For ten years this exhibition celebrated the sources of inspiration shared by Indian and Western artists; and at the same time, it traced the role of migrants from India via Suriname through songs, memorabilia, and documentary film footage.
Photographs © Ludwig Pesch
This exhibition was one of the five themes in the exhibition “Round and About India”: Wanderings
Storytellers and actors brought their stories to every corner of India. Today their narrative boxes, scrolls and performances are increasingly being replaced by modern mediums, but they have not yet disappeared.
India is a country of stories and storytellers. Opportunities abound in the exhibition Round and About India to watch and listen to narratives about people, ideas and objects. Every item has a tale, every person has something to tell. Whether it is festivals and processions, commerce and history, gods and heroes, pilgrimages and wanderings.
In this exhibition these stories are the central features of performances in dance, theatre and music.

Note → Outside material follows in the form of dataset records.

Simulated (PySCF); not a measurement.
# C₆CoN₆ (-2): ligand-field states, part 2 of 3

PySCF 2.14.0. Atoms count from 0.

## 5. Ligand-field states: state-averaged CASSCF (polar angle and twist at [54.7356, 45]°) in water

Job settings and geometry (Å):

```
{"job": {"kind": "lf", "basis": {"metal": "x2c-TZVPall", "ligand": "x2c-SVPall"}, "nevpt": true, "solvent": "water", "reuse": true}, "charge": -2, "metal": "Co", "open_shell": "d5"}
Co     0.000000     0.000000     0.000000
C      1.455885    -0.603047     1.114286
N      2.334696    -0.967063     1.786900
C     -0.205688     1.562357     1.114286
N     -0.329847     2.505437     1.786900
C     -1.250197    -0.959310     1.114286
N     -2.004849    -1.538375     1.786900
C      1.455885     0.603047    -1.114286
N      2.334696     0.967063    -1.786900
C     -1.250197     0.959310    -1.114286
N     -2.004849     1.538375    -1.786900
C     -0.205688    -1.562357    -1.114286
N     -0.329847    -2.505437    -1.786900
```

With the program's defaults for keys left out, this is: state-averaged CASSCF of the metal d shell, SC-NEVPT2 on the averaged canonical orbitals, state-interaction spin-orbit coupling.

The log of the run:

Some notes on Rabindranath Tagore and his role in fostering “sympathy of the East and West” during his visit to The Netherlands in fall 1920
In his poetry, for which he received the Nobel Prize for Literature as Asia’s first awardee in 1913, Rabindranath Tagore uses musical instruments as metaphors for self-realization and transcendence; notably the vina (or “veena”, often translated as “harp”) and the flute. In a letter to Frederik van Eeden, his Dutch translator, he wrote:
Very often I think and feel that I am like a flute – the flute that cannot talk but when the breath is upon it, can sing. I am sure you have seen me in my book and I shall never be able to make myself seen to you when we meet; for the body of the lamp is dark, it has no expression, only its flame has the language.
(signed in London on 9 August 1913, seven years before visiting the Netherlands) 
In another letter to Van Eeden, Tagore wrote about a quest he shared with leading minds all over the world:
Still I cannot deny that this award of the Nobel Prize has been a great thing. It is the handshake of sympathy of the East and West across the water – it has proclaimed the oneness of humanity.
(signed in Shanti Niketan, 12 December 1913) 
In 1920 Tagore spoke before packed houses including the “free congregation”: the humanistic and cosmopolitan “Vrije Gemeente” whose highly placed members had built a magnificent church at the Weteringschans in Amsterdam. (It now houses Amsterdam’s prime pop venue, known as “Paradiso”.)
Tagore’s lecture tour made a lasting impression on countless listeners:
Rabindranath Tagore (1861-1941) and the Dutch writer, psychiatrist and Utopist Frederik van Eeden (1860-1932) exchanged correspondence between 1913 and 1928, and met in Amsterdam in 1920. When Van Eeden discovered Tagore’s poetry in 1913, he experienced a feeling of profound recognition and went on to translate a considerable amount of Tagore’s poetic work into Dutch, starting with Gitanjali [Wijzangen]. Van Eeden’s translations became very popular in the Netherlands, also among composers. 
Van Eeden’s father (the elder Frederick van Eeden) was in fact the co-founder of what later became the Tropenmuseum, established as the “Colonial Museum” in nearby Haarlem in 1864. The grand building in Amsterdam dates from 1923. 
Even though the above quote confirms his fondness for the simple bansuri bamboo flute, an instrument he often heard played during Santal festivities – on “tribal” land where Santiniketan was founded – Tagore neither practiced it himself. (So he would hardly have been “India’s greatest flautist”, as mistakenly suggested in one exhibition text.)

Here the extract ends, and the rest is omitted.